The Senate has constituted a 10-member ad-hoc committee to conduct the probe, including a public hearing on the North East humanitarian crisis.
Toward this, it has constituted a 10-member ad hoc committee headed by Sen. Shehu Sani to conduct the probe, including a public hearing on the issue.
The committee is expected to ascertain how much has been released to the Presidential Initiative on the North-East and how the funds have been utilized from inception to date.
It is also expected to investigate the diversion of grains and other food items from the strategic grains reserves, National Emergency Management Agency (NEMA) and other sources for Internally Displaced Persons (IDPs).
The Senate also mandated the committee to investigate the insignificant presence of the Ministry of Health in the zone, and charged it to complete the assignment in two weeks.
It stated that no fewer than 4.5 million people in the zone were in dire need of assistance, adding that one million people were in danger of extreme malnutrition.
The lawmakers alleged that the Federal Government had not done enough in providing relief materials to the IDPs’ camps in Borno, Adamawa and Yobe.
The move by the red chamber was sequel to a motion by Sen. Baba Garbai and 18 others.

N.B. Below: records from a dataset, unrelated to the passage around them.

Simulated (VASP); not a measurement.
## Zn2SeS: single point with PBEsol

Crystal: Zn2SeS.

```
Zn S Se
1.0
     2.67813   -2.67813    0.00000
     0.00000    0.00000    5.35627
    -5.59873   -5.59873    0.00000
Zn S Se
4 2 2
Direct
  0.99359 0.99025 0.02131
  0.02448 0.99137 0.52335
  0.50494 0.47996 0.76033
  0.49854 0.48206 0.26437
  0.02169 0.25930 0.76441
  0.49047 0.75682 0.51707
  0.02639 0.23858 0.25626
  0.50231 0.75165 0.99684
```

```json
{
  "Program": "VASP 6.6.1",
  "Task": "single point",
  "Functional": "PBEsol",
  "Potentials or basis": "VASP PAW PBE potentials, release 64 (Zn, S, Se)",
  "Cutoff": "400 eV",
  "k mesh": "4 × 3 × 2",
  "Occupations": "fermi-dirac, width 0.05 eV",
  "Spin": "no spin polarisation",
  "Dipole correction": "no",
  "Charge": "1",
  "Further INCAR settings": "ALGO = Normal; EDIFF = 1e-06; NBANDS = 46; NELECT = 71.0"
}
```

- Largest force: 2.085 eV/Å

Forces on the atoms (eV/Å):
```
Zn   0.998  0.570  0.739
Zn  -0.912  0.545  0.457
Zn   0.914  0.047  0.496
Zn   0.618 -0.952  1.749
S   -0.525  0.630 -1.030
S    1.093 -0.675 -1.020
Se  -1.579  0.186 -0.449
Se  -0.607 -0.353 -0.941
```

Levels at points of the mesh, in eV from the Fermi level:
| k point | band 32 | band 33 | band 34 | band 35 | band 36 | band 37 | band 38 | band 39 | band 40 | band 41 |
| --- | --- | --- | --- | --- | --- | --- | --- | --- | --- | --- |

Presenting the motion, Garbai said that the presidential initiative on the North-East which was inaugurated by President Muhammadu Buhari about a year ago to manage the crisis was yet to show tangible result.
He said that although half of the money had been released, the project was yet to show signs of yielding results.
“I am also worried that notwithstanding the huge budgetary allocation by the National Assembly, and the various releases by the Executive as exemplified in the table, including significant donations from many donors, the situation on ground is not cheering.
“Rather than use the money appropriated for the IDPs and the North-East to ameliorate the problems, the focus of the disbursement so far may have been used to feather other interests.
“All these are replete in the summary of transactions so far released.
“There are some allegations of diversion of 63 trucks of grains released from the strategic grains reserve allocated to the IDPs in Borno by the Federal Government,” he said.
In his contribution, Leader of the Senate, Sen. Ali Ndume, pleaded with his colleagues to take a firm position and demand that the right thing should be done.
He painted a gloomy picture of the humanitarian crisis in the area and queried why the Federal Government had refused to intervene.
“I beg you in the name of God, take this motion seriously; time is not on our side.
“In Borno, the situation is unfair compared to other places. The last time I tried to go to my local government, I could only access the local government headquarters but could not access my town.
“This Senate is known for standing up for Nigerians when it’s needed; I beg you to stand up.
“The suffering in Borno State is beyond any body’s imagination. Almost one hundred trucks have been diverted and these trucks were for IDPs.
“Out of the 133 trucks approved for them, only 53 have been delivered. We need to stand up and do the right thing; the humanitarian crisis in the North-East is bad.
“If you go to Maiduguri, you will not see the presence of the Federal Government. You only see foreign donor agencies,” he said.
In his remarks, Deputy President of the Senate, Ike Ekweremadu, compared the situation in the North-East to post-Nigerian Civil War humanitarian crisis in today’s South-East.
He said that as a witness to the humanitarian crisis, he would support any move to assist the victims.
“I saw the humanitarian crisis in the North-East and I wept. I have been a victim and that was during the Biafran civil war.
“Then, we were told that the Biafran war was the greatest humanitarian crisis in the world.
“Today, we are being told that the North-East is witnessing the worst humanitarian crisis. Some people are making fortunes from the misfortunes of other Nigerians,” Ekweremadu said.
According to details on the motion, over N1 billion has been released by the Federal Government out of the N10 billion budgeted for resettlement and welfare of IDPs.
The senate alleged that some companies handling the contracts for food supply and some temporary construction work had not lived up to expectation.
The chamber listed 21 companies that were awarded contracts and paid by the Federal Government to supply food items and provide logistics for the resettlement of IDPs.
It, however, alleged that there was nothing on ground to show that the companies had made supplies to IDPs.